Disarmament has long been a sticking point in talks between
the PNG government, the government-backed Bougainville Resistance
Force (BRF) and various factions of the Bougainville Revolutionary
Army (BRA), which fought an eight-year war for secession from
PNG.
The PNG government of Sir Mekere Morauta had demanded that
a weapons pact be signed before any further discussion on promised
autonomy for Bougainville and an eventual referendum on independence.

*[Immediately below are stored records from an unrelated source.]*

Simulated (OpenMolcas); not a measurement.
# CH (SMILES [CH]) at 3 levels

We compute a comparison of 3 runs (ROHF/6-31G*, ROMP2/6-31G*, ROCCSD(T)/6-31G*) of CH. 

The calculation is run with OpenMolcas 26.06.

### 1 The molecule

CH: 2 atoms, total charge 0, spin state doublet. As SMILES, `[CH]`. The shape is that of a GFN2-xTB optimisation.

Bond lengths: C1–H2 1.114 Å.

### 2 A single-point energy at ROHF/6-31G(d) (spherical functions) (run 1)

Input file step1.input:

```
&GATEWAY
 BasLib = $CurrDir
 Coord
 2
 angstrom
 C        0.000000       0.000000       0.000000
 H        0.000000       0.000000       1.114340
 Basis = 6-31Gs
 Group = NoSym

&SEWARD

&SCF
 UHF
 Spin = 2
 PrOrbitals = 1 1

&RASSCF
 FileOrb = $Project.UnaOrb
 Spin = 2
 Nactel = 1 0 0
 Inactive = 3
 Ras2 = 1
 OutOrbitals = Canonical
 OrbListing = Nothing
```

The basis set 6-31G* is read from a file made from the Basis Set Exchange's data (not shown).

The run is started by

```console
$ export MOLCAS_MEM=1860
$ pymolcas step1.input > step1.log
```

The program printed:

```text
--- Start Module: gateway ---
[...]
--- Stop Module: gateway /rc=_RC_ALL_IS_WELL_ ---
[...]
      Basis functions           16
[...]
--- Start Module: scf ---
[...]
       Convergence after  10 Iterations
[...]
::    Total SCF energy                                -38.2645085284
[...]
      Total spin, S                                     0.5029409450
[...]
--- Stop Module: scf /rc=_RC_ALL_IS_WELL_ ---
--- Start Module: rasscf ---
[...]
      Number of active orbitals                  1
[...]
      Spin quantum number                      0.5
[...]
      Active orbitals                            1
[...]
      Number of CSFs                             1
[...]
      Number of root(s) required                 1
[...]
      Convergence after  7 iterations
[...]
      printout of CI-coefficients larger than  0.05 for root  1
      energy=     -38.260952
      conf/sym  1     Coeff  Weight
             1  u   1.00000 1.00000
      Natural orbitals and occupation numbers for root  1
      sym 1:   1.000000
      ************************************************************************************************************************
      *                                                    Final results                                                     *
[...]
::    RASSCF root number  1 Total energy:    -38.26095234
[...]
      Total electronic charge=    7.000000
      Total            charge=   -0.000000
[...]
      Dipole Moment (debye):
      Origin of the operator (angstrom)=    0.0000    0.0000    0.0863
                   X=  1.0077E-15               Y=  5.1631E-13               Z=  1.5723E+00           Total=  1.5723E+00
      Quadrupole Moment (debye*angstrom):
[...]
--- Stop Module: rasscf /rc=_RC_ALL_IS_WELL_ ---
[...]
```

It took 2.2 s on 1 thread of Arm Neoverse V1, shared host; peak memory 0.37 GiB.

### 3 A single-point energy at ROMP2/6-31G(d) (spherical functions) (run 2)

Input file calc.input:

In January, at Australian insistence, Mekere's government abandoned
PNG's longstanding opposition to Bougainville separatism and signed
the Kokopo agreement. In return for the Bougainville groups promising
to disarm, it provided for autonomy, to be followed by vote on
secession in 10-15 years, subject to the PNG parliament passing
a constitutional amendment to permit a breakaway. Australian Foreign
Minister Alexander Downer made several visits to PNG to push for
the agreement.
But conflicts over the timing of weapon disposal and the extent
of autonomy led to the breakdown of week-long talks in the northern
Australian city of Townsville at the end of February. The BRA
insisted that it would keep its weapons until after an autonomous
government was elected. The PNG government and the BRF were adamant
that all guns be handed over before elections.
In May, the Australian and New Zealand-dominated Peace Monitoring
Group organised for 40 ex-combatants from Bougainville and neighbouring
Buka Island to be airlifted by helicopter to Togarau village,
in the Rotokas Mountains, for the latest talks. However, one BRA
faction, Francis Ona's Meekamui Defence Force, refused to attend.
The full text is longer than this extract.